We are home, but everything is not the same as the way we left it. Helen and Mrs. Hall decided, while I was gone, to stop sleeping in their chicken tractor roost and to stop laying eggs in the nest box, but instead are sleeping on top of my cement elephant (which was meant to be a fountain but has become a vine covered planter) and laying eggs on the porch and on the ground under the elephant. I think it's kind of cute to have chickens perched on an elephants head in the back yard, but I don't think it is the most sensible place to sleep while it's raining, nor is it the most safe place to sleep should a predator actually make it past the neighbors dogs. Chickens do not have a reputation for being sensible, so I'll have to help them out by re-training them. Party is over ladies, back to chicken behavior boot camp!
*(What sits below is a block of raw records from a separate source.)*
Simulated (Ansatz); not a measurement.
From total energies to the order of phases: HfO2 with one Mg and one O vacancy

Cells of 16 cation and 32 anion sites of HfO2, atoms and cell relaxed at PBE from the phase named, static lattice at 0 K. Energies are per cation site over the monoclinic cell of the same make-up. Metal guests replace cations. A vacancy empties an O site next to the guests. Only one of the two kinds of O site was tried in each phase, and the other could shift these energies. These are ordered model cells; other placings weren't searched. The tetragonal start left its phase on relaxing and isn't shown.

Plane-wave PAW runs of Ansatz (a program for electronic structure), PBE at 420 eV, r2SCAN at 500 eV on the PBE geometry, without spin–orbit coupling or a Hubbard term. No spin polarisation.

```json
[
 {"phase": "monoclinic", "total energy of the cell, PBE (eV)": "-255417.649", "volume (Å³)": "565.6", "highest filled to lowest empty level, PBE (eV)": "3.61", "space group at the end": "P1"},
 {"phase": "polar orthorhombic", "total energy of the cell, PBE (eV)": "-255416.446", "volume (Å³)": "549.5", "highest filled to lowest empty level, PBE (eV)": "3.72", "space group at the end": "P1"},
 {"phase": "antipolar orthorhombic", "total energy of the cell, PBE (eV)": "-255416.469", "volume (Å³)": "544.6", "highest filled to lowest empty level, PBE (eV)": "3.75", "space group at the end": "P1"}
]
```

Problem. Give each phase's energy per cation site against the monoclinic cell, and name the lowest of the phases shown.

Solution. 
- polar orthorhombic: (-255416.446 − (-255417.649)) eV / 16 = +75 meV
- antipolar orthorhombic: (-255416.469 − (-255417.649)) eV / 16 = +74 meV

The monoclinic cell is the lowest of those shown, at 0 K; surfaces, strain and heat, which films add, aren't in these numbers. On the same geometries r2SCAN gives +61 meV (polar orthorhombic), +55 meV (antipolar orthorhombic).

I can tell by the variety of vegetables and herbs that I was able to pick from the garden on Saturday morning, that the garden hasn't missed me much. The weeds definitely haven't missed me, since they are flourishing right along with the vegetables. With some of the many eggs Helen and Mrs. Hall deposited in weird locations, mom created a veggie omelet masterpiece to give us energy while she, Jamie, and I cleaned the front porch and did other chores. I always know when someone volunteers to help me clean that it's time to pay some attention to my housekeeping. When mom messaged me while I was out of town to ask if I meant to leave piles of torn apart garlic bulbs on the front porch, I had a faint recollection of leaving it look more like a potting shed than a attractive entry to our home. The porch got the kind of deep cleaning that involved the serious elbow grease that can only be achieved under a mother's direction, so I shall no longer be an embarrassment to my neighbors. Although I'm not sure even a squeaky clean front porch can compensate for chickens sleeping on an elephant head.
We opened the second to last bottle of the Feb. 2012, Strawberry vintage, one of my home made favorites so far. I'm sad that's it is almost gone, but I needed a drink after what I saw inside my house upon returning from our long absence.
I've learned, the hard way, that it's important to take out the trash, and to not leave any fresh fruit sitting in bowls on the counter when I'm going to be gone for several days. I have also learned that an innocent and not quite ripe tomato can ripen and turn to a varnish dissolving acid puddle on a quick trip away. I once forgot a banana in the trunk of my car and was nearly convinced that I would need an exorcism to remove the unholy smell. So, before I left for a month away I made sure to double check that I didn't leave anything fruity out where it could go feral.
This blue jewel is the butt end of a loaf of homemade bread that I left wrapped in a plastic grocery bag. Disgusting, I know, but child's play compared to what we found...
I was just pointing out to Jamie that the sweet potatoes that were in the top of a colander in the kitchen, with some onions, had grown vines that were nearly two feet tall. We were admiring their growth and I lifted the colander from where it was sitting. This must have unsealed it from it's resting place, because a gush of back liquid ran from the holes in the bottom of the colander and spewed, like a fast motion lava flow, from the colander, over a chair, and across the floor. A cloud of gnats swarmed into the air. We screamed. Both of us, and not just timid squeals of icky-ness, but real screams, because what our brains saw, sprinkled in the chocolate colored, foul smelling potato juice, even before our eyes really understood what we were seeing, were... baby gnats! We took up a simultaneous cry of "MAGGOTS! MAGGOTS!", like it was some sort of fire alarm. I quickly set the colander back down, like there was some hope to undo what had happened, but there is no going back once something like this has been released into the world. My legs started moving on their own, in that way they do when the flight or fight instinct is triggered, but there is no place to run, so I just sort of jogged in place and turned in circles. My mind automatically rapid fire rifled through, and then discarded, all my emergency preparedness training - fire extinguisher? first aid kit? tourniquet?! - before it really hit me that I have had no training for this emergency. There is nothing I can do to save this situation. There are maggots! In the kitchen! And all I have to arm myself with is paper towels. While all this is flashing through my brain, Jamie has begun to laugh, and I would argue that it's not just the normal glee of seeing a sibling traumatized, but the brittle laughter of someone who's brain is breaking, and the only way to release the pressure is to laugh dementedly. At least that 's what it sounded like to me while I was freaking out.
It's good to be home!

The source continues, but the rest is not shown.